Client

tdclient.client.Client class is a public interface for tdclient. It provides methods for executions for REST API.

tdclient.client

class tdclient.client.Client(*args: Any, **kwargs: Any)[source]

Bases: object

API Client for Treasure Data Service

add_apikey(name: str) bool[source]
Parameters:

name (str) – name of the user

Returns:

True if success

add_user(name: str, org: str, email: str, password: str) bool[source]

Add a new user

Parameters:
  • name (str) – name of the user

  • org (str) – organization

  • email – (str): e-mail address

  • password (str) – password

Returns:

True if success

bulk_import(name: str) BulkImport[source]

Get a bulk import session

Parameters:

name (str) – name of a bulk import session

Returns:

tdclient.models.BulkImport

bulk_import_delete_part(name: str, part_name: str) bool[source]

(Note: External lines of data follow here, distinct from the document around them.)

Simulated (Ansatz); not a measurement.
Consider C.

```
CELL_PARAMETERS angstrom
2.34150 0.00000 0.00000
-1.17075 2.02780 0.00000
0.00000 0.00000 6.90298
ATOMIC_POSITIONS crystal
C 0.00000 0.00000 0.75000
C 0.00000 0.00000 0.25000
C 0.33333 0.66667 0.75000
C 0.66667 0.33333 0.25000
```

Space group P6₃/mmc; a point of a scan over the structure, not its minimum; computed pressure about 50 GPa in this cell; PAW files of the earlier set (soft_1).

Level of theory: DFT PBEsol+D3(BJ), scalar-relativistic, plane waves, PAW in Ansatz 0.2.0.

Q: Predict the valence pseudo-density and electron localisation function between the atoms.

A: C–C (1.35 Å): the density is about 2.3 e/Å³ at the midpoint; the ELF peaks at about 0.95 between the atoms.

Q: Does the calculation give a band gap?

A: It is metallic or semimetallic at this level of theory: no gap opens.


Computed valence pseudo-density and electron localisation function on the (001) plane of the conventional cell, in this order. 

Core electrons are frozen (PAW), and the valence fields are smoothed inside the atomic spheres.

Delete a part from a bulk import session

Parameters:
  • name (str) – name of a bulk import session

  • part_name (str) – name of a part of the bulk import session

Returns:

True if success

bulk_import_error_records(name: str) Iterator[dict[str, Any]][source]
Parameters:

name (str) – name of a bulk import session

Returns:

an iterator of error records

bulk_import_upload_file(name: str, part_name: str, format: Literal['msgpack', 'msgpack.gz', 'json', 'json.gz', 'csv', 'csv.gz', 'tsv', 'tsv.gz'], file: str | bytes | IO[bytes], **kwargs: Any) None[source]

Upload a part to Bulk Import session, from an existing file on filesystem.

Parameters:
  • name (str) – name of a bulk import session

  • part_name (str) – name of a part of the bulk import session

  • format (str) – format of data type (e.g. “msgpack”, “json”, “csv”, “tsv”)

  • file (str or file-like) – the name of a file, or a file-like object, containing the data

  • **kwargs – extra arguments.

There is more documentation on format, file and **kwargs at file import parameters.

In particular, for “csv” and “tsv” data, you can change how data columns are parsed using the dtypes and converters arguments.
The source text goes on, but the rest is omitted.